How much of the company is built on borrowed money? Enter total debt and shareholders' equity from the balance sheet to get the D/E ratio, the debt share of total capital, and a plain-English read on the leverage level.
Answer first: the debt-to-equity ratio divides what a company owes by what its owners have put in (and retained). This debt-to-equity calculator returns the D/E ratio plus two companion views of the same balance sheet — the percentage of capital funded by debt and the percentage funded by equity — and translates the result into a leverage category.
D/E = Total debt ÷ Shareholders' equity
Example: $600M of debt and $1,000M of equity → D/E = 0.60. Debt funds 600 ÷ 1,600 = 37.5% of total capital; equity funds the remaining 62.5%. For every dollar shareholders have at stake, lenders have sixty cents.
Leverage is the balance sheet's volume knob. A company financed mostly by equity moves with its business; a company financed mostly by debt amplifies everything — profits in good years, pain in bad ones — because interest is owed no matter what revenue does. D/E is the fastest way to see which kind of company you're looking at before any earnings ratio can flatter it.

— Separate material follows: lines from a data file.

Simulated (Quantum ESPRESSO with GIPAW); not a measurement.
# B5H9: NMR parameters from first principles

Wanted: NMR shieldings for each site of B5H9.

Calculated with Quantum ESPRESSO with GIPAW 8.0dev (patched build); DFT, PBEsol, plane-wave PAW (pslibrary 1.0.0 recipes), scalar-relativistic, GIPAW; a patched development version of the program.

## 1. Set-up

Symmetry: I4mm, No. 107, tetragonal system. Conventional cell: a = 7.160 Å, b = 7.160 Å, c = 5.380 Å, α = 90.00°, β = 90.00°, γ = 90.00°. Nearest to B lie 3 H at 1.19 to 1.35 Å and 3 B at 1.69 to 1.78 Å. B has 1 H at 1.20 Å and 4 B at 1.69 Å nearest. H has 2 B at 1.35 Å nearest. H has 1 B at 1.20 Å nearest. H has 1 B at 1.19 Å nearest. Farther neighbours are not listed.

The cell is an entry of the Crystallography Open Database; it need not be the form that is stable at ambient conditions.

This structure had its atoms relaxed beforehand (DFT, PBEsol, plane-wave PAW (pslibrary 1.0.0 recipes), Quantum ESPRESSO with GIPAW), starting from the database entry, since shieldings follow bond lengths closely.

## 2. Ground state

Convention varies, and it changes the answer. The strict version uses interest-bearing debt only: short-term borrowings plus long-term debt (and, since accounting rules changed in 2019, usually lease liabilities too). The broad version uses total liabilities, sweeping in payables, deferred taxes and everything else a company owes — always a bigger number. Neither is wrong; they answer slightly different questions. Just never compare a strict-definition D/E for one company against a broad-definition D/E for another. This calculator accepts whichever figure you enter — be consistent.
There is no universal "good" D/E. Software firms often run near zero because they need little physical capital. Manufacturers, airlines and telecoms carry 1–2× as a matter of course, since factories and networks are debt-financed. Utilities run higher still against regulated, predictable cash flows — and banks are a category of their own, where high leverage is the business model and regulators, not rules of thumb, set the limits. The useful comparison is always against direct peers and against the company's own history: a D/E drifting from 0.5 to 2.0 over three years is a story that demands an explanation, whatever the industry.
Why do healthy companies borrow at all? Because when a business earns more on its assets than the interest it pays, the surplus flows to shareholders and lifts return on equity — the equity-multiplier term in DuPont analysis is exactly this effect. The same mechanism runs in reverse in a downturn: revenue falls, interest doesn't, and equity absorbs the whole shock. That's why value investors read D/E next to interest coverage and cash flow stability, not in isolation, and why a high-ROE company with a high D/E deserves extra skepticism.
Reality check: a single balance-sheet ratio can't capture debt maturities, interest rates, covenants or off-balance-sheet obligations, and definitions of "debt" differ between data providers. Educational calculator only, not financial advice. Pull the real numbers from company 10-K filings, free on the SEC's EDGAR at sec.gov.
Round out the picture with the ROE calculator (leverage inflates it), the price-to-book calculator (equity is its denominator too), what is leverage in trading? for the personal-account version, and fundamental analysis basics for the full framework.
Last updated July 2, 2026 · Written by Mustafa Bilgic. Educational only — not financial advice.
Divide total debt by total shareholders' equity, both from the balance sheet. $600 million of debt against $1 billion of equity gives a D/E of 0.6 — sixty cents of debt for every dollar of owners' capital. Some analysts use total liabilities instead of interest-bearing debt, which produces a higher figure, so always note which definition you are using.
It depends heavily on the industry. Below about 1.0 is conservative for most operating companies, 1.0–2.0 is common for capital-intensive businesses, and utilities and banks routinely run higher because of their business models. The red flag is a company whose D/E is far above its industry peers or climbing rapidly.
No — debt magnifies both outcomes. Cheap borrowed money can raise returns on shareholders' equity in good times, which is why some leverage is normal. The danger is that fixed interest payments do not shrink when revenue does, so the same leverage that boosts good years deepens bad ones.
Then the ratio has no meaning: liabilities exceed assets, often after years of losses or massive buybacks. Negative equity is not automatically fatal, but D/E cannot describe it — you would look at debt-to-EBITDA or interest coverage instead.